More heart than head: Aditi Moghe on screenwriting

More heart than head: Aditi Moghe on screenwriting

Aditi Moghe

In an industry where writers receive little credit, Aditi Moghe had made a space for herself in the Marathi film industry. That's very clearly seen with her writing in 'Cycle' and 'Hampi'. 

In an interview with Showtime, she talks about how she came to write scripts.

Indian cinema is infamous for being made without scripts. How did you get into screenwriting?  

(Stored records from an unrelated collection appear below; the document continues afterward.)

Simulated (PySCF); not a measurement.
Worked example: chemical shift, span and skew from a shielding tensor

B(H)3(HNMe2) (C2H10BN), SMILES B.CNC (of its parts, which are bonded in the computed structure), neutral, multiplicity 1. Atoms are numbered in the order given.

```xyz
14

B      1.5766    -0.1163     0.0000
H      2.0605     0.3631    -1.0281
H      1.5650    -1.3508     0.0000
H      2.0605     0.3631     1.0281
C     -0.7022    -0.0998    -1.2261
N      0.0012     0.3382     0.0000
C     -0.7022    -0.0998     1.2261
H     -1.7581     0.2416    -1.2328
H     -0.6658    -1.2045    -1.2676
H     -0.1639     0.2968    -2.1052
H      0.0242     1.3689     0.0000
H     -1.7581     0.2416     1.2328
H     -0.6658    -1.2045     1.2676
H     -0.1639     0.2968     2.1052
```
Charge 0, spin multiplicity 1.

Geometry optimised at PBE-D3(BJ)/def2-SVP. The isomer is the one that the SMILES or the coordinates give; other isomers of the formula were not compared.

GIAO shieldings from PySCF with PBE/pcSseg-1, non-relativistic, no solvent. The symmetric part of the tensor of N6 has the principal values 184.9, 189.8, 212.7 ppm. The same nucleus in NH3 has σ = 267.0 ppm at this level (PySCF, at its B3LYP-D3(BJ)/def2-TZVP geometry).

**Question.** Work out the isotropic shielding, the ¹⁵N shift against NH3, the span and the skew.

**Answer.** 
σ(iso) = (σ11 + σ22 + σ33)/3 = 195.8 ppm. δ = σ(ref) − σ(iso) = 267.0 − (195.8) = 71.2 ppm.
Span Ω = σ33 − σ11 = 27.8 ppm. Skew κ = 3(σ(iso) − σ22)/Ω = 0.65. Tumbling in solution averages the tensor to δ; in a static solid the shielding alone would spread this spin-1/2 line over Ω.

For a long time, I was clueless about what I wanted to do. I was conducting research for a period film when I met an assistant director. During a chai session, he mentioned that he was looking for a writer. We thought of developing the story together, till he could get a professional writer on board. But somehow, we bonded and came up with 'Coffee Ani Barach Kahi' (Coffee and More). After hundreds of narrations, and too many rejections, Prakash Kunte decided to produce the film himself. 

I learnt the craft by watching films. I used to research and write non-fictional regional shows. It is a good time to be a screenwriter in India. I could not have imagined doing this in the ’90s. For filmmakers and studios who believe in content, writing is the most crucial aspect of cinema. I have been fortunate enough to get the credit I deserve. The money is getting better.

The story of 'Cycle' is so authentic, simple, and beautiful. What inspired the story?

My father has been obsessed with cycles all his life. 'Cycle' is a story about my sweet and wonderfully weird father. The story is set in Konkan. I am familiar with the region and that helped get the details right. To get the production design right, we hired a researcher. 

'Hampi' is the story of a young woman on a journey of self-discovery. Tell us how that came about.  

'Hampi' is about a cynical protagonist with existential angst who then realises that love is natural to all living beings. And that if we breathe and take some time off, we realise that most of our reactions are loud, dramatic, and unnecessary. Whenever I have left home or my other comfort zones, I have realised there is so much more to life. 'Hampi' was an attempt to express all of that. 

What kind of opportunities are you looking for? 

I would love to go global, of course. Stories that are universal can be told in any language. I eventually want to work as a creative producer, travel the world and create experiences unrestricted by language and culture. I am currently developing two Hindi projects and two Marathi projects.